Up until mid-afternoon on September 7, it was expected that British prime minister David Cameron would make headlines by announcing that the UK would finally take in a significant number of refugees from Syria’s conflict. What’s more, the chatter in London was that Cameron might try – more than two years after parliament blocked military intervention against the Assad regime – to get authorisation for British air strikes against the Islamic State in Syria.
However, Cameron had a surprise for MPs, the media, and Syria-watchers alike. While saying that Britain would accept 20,000 refugees over five years, his more dramatic announcement was that the Royal Air Force had carried out its first attack inside Syria – a drone strike on August 21, which killed three Islamic State fighters, including two British nationals.
The prime minister declared this an “act of self-defence” to stop terrorism on British soil. But the announcement raises an array of difficult questions.
Avoiding the hard questions
Before the announcement, Cameron had put himself in a corner over the Syrian refugee question. Only a week earlier, he had said that he was satisfied with a British policy that had taken in only 216 Syrian refugees from outside the UK, although 5,000 other Syrians have been in some form of protection since 2011.
Then the photograph of the drowned toddler Aylan Kurdi on a Turkish beach and the images of refugees effectively trapped at Hungarian train stations mobilised public opinion in favour of a quick response. Trying to hold the line, Cameron said:
We think the most important thing is to try to bring peace and stability to that part of the world. I don’t think there is an answer that can be achieved simply by taking more and more refugees.
But that raised the obvious question: given that more than 15m people are said to have been displaced from Syria and Iraq, what exactly would Britain do to check this four-and-a-half-year conflict?

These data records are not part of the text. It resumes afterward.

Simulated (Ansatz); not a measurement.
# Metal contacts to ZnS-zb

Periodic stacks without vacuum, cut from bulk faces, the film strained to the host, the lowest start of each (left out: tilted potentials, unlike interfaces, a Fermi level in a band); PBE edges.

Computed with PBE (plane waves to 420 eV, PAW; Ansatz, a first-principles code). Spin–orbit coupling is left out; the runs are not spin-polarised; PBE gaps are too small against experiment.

Given that a primary cause of displacement has been the Assad regime’s attacks on civilian areas, the logical answer would be to prevent Damascus from launching such attacks in the future. But ever since parliament rejected military intervention following the regime’s chemical attacks in August 2013, the government has shied away from proposing operations inside Syria, even to set up a “safe haven” or “no-fly zone”.
To avoid the challenge of what should be done about Assad, the prime minister and his ministers have long invoked the spectre of Islamic State. They have warned that the “terrorists” must be prevented from attacking inside Britain, and have thereby also shifted the debate away from preventing the group’s attacks within Syria.
In July, British officials tested the waters for operations, leaking to the media that British pilots – but not British warplanes – had been involved in the US-led coalition’s attacks against militants in northern Syria. However, the story receded, apparently because the government assessed that the time was still not right for any military commitment.
Cameron’s statement on Monday was a relatively low-cost diversion – even if the government now faces questions about the legality of the attack in Syria. For now, the focus on the specific drone strike on August 21 will replace attention to the wider question of British participation in the coalition against Islamic State. If the public reaction is not too sharp about the killings, the event could pave the way for an approach to parliament for more operations.
More importantly, the issue of what to do about Assad has been kicked into the long grass once more. Even though that is the central question in the Syrian conflict, it – and the refugee issue – can be replaced with chatter about “what to do about the terrorists?”
“Targeted killings” are by their very nature cloaked in uncertainty. We are unlikely ever to know what reliable information lies behind Cameron’s declaration: “We had no way of preventing planned attacks on our country without taking direct action.”
But the prime minister’s statement skirted around some much greater uncertainties.
What, if anything, will be done about the Syrian crisis? If Britain does take in 20,000 refugees over five years, what happens to the millions of others left out? And how long will the killing be allowed to continue – whoever does it – with no realistic prospect of a “safe haven”?